William Faulkner's first novel, Soldier's Pay barely sold when it was released in 1926. Neither did Saul Bellow's in 1944, Kurt Vonnegut's in 1952, Cormac McCarthy's in 1965, or David Foster Wallace's in 1987. All of these books garnered tepid reviews and bare-minimum sales. Ever since Nathaniel Hawthorne's 1828 debut sold so poorly that the author burned the remaining copies out of embarrassment, flopped first novels have been an American tradition.
Publishers have typically taken the long view, expending great effort and bushels of money to keep struggling authors writing away for years, banking on the hope of eventual literary success. It is to this dedication that we owe America's status as one of the great literary pillars of the world. Now, that dedication is faltering, and with it, the future of the great American novel. But it's not too late to save the novel.
Random House or Harper Collins would never deliberately cut loose the next Faulkner, of course. But it's not hard to imagine a poor and struggling but brilliant and promising young author living in, say, the lower Mississippi Delta, able neither to scrape by on bare-minimum advances nor to keep the attention of a publisher now desperate for quick successes. With publishers cutting back, there is a risk that we might lose the next Faulkner without even knowing we've lost him. And that risk is real.

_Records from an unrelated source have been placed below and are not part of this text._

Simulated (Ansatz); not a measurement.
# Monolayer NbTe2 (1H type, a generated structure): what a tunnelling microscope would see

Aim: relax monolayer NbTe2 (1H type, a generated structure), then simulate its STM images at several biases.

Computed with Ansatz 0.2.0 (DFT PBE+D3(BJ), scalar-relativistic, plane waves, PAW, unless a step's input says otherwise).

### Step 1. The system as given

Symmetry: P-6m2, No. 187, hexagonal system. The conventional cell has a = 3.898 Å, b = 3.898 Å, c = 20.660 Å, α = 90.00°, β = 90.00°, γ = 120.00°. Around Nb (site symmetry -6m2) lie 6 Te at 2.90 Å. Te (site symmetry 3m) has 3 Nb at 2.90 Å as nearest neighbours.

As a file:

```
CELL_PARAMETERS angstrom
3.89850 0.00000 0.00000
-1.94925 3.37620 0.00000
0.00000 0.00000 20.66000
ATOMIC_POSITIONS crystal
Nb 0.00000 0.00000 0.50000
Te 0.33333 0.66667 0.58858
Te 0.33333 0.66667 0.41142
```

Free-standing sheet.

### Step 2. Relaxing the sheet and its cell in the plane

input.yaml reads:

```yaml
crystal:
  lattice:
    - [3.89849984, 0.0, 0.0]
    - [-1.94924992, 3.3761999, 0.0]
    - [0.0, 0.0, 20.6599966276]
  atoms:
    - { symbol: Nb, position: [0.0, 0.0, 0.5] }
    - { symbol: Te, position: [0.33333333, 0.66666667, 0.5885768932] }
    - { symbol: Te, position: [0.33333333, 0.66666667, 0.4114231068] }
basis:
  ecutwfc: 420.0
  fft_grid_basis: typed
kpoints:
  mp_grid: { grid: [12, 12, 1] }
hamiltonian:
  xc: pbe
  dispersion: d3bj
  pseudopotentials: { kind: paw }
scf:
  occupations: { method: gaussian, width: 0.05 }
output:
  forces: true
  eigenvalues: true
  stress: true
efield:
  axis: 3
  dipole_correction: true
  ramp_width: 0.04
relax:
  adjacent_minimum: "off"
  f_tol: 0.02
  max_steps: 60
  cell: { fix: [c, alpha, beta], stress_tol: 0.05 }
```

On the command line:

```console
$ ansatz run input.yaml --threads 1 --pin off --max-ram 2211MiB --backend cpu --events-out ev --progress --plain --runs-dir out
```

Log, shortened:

Book publishing's increasing obsession with blockbuster names began before the recession made every galley a house's big break or bust. Look at the literary celebrities of the past 20 years: Bret Easton Ellis, Jonathan Safran Foer, Jonathan Franzen, Dave Eggers, Sherman Alexie, Jeffrey Eugenides. All produced big hits with their first books. If Ellis's debut had been a promising but disappointing flop, rather than the epoch-defining Less Than Zero, would his publisher have dropped him before he had the chance to write literature that would ultimately help shape America's understanding of the 1980s? The answer 20 years ago would have been "maybe," but today it would be "absolutely." As we struggle to understand an economy toppled by the very forces Ellis details -- malicious greed, perilous shortsightedness, debaucherous self-interest -- it's easy to see great literature's value to society.
Of course, many industries are beleaguered today, and President Obama can only act as CEO for so many. But literary fiction is different from banks or cars in that it's never been about profit. Like education, which is socialized, and health care, which should be, literature is a national resource that we can't afford to lose. That's why we need to adopt a set of tax incentives that would make it easier, or even in a publisher's interest, to take chances on new and underselling authors. Rather than making the next Faulkner a liability, make him an asset.
Publishing houses that print only small-run fiction by authors who have never achieved high sales should be afforded tax breaks on whatever revenue they do pull in. Better yet, tax only novels that sell a certain number of copies, reducing the risk inherent in authors that may undersell. Allow houses to write off a portion of the marketing for first-time authors who don't have the name recognition of established writers, an imbalance that has led many publishers to all but abandon advertising campaigns for anyone less successful than J. K. Rowling.
The monolithic giants of book publishing should receive similar tax incentives for specialized imprints that publish only new or less-than-profitable authors. Let the whole company get a break for maintaining a branch that's demonstrably about nurturing talent, not profits. Then publishers like Random House would be fighting to preserve their for-the-love-of-literature divisions rather than shed them. After all, small imprints are actually cheaper to run, since they aren't burdened by the giant advances of big houses. Helping publishers shift resources to these imprints would ultimately serve their bottom line.
Of course, the government would have to establish guidelines to prevent publishers from gaming the system. Once authors produce anything close to a commercial success, for example, their books would not qualify for further protection. But I doubt there's much risk for exploitation. Only a banker could produce a disastrous work-around like credit-default swaps. And only a novelist could understand the cultural forces that led him there. If we're going to spend trillions fixing balance sheets, maybe we should consider the struggling writers who might one day decipher the very human forces behind those balance sheets.